COLUMN – Bolstering Barbadian democracy
The system of Government we negotiated at Independence has served us well.
One of the best features of that system has been the development of a strong two-party system, the bedrock of Barbados’ legendary political stability.
But it’s time to move on to make our governance more accountable and transparent and, most of all, our democracy more participatory.
We might start by reforming our electoral system, without destroying our two-party system.
One way of doing that might be a sensible compromise between the “first-past-the-post” system which we currently have, and proportional representation, widely used throughout the world.

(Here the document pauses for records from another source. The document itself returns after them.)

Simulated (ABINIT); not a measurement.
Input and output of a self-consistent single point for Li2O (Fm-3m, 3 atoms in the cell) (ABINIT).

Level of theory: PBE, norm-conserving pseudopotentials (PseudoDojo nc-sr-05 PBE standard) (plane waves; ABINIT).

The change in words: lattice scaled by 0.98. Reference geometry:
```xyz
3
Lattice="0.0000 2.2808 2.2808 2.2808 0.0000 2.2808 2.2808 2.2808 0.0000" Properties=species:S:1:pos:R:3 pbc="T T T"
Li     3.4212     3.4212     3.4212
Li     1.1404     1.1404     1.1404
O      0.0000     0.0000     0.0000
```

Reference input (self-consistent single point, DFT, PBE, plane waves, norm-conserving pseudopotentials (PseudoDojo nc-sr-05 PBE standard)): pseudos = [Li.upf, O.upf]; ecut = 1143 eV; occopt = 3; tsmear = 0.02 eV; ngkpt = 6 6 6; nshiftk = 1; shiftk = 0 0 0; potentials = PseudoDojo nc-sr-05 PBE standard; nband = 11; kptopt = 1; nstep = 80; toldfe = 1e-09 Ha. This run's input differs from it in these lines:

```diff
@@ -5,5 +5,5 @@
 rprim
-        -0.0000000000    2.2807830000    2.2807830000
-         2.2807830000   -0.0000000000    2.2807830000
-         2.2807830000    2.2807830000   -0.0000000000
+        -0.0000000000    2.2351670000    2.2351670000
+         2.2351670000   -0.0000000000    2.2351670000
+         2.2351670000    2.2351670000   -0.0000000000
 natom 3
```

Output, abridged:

The compromise is known as “mixed-member proportional representation” or sometimes as the “additional member system”, used by Germany and New Zealand among other countries. This combines single-member constituency voting with proportional representation voting. Usually half of the members of the legislature are elected in single-member constituencies by a simple majority. The other half are elected by a party list vote and added on to the constituency members so that each party has its appropriate share of seats in the legislature.
How would this work in Barbados?
One possible scenario: first of all, we abolish the Senate (waste of time and money) and have a unicameral legislature of 50 seats (one less than the present set-up).
Thirty of the seats would be elected in single-member constituencies, and 20 would be allocated according to the party preference expressed by the voter. So, in an election people would cast two votes on a double ballot.
First, on the left side of the ballot (the constituency representative portion), they would vote for their single-member constituency candidate (same 30 constituencies). The candidate with the most votes wins and would represent the constituency. Thus 30 seats would be allocated on the first-past-the-post system.
On the right side of the ballot (the party list portion), electors would vote for a party contesting the election and the other 20 seats in Parliament would be allocated so as to make the total seats won by each party equal to its percentage share of the popular vote.
So let’s take a hypothetical election in which three parties contest the election: the BLP, the DLP and the XYZ. The BLP wins 51 per cent of the party preference vote, the DLP wins 46 per cent, and the XYZ wins three per cent. Each party is entitled to its percentage share of the 50 seats: BLP, 26; DLP, 23; and XYZ, 1.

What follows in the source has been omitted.